And so that is where we see it coming in, and we just see, we see dealers, we see customers being open to, you know, looking at different versions of what maybe they had not considered before, and that is where we are seeing it. On a percent basis, I cannot really tell you, you know, it has gone from x to y. We just see it. We see it in presale metrics. We see it flowing through based on what customers and what dealers sell what products. And so that is kind of contextually, you know, how we see this developing and happening, what the background for that, that color commentary on that comment.
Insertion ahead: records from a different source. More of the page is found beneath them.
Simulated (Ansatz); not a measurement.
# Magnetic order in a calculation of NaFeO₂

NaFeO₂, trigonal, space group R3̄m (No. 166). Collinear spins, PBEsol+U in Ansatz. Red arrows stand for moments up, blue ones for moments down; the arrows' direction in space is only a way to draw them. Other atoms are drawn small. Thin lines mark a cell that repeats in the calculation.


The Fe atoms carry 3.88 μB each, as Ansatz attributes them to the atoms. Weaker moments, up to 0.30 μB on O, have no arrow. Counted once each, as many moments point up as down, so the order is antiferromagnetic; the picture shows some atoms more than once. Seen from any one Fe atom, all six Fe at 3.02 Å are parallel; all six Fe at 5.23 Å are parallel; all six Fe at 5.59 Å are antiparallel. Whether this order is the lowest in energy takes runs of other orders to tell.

Steve Ramsey: Okay. That is interesting. I mean, I would think you guys have an advantage to play a part of that trend given you play strongly in both categories. So interesting to hear that.

Jeff Lorenger: Yes. I think that is right.

Steve Ramsey: Yep. Okay. And then flipping to the resi segment, this was touched on earlier that the sales were strong. Orders in May and June were good despite the environment. Do you attribute that to share gains? Or maybe some comps help on the R&R side? But how would you describe the outperformance?

VP Berger: Yeah. I think part of it, you know, you have got to break it apart here, Steven, on the new construction side. We think we are starting to see our initiatives come through. Permits are down, and our unit volumes are better than that, that is a signal that we are expanding the market or taking share. So I feel that is happening. And I think we have been about on the remodel side, there have been a lot of initiatives around, you know, dealer activity, dealer activation, more improvement in the DIY space or home improvement retail, and we are getting more placement there.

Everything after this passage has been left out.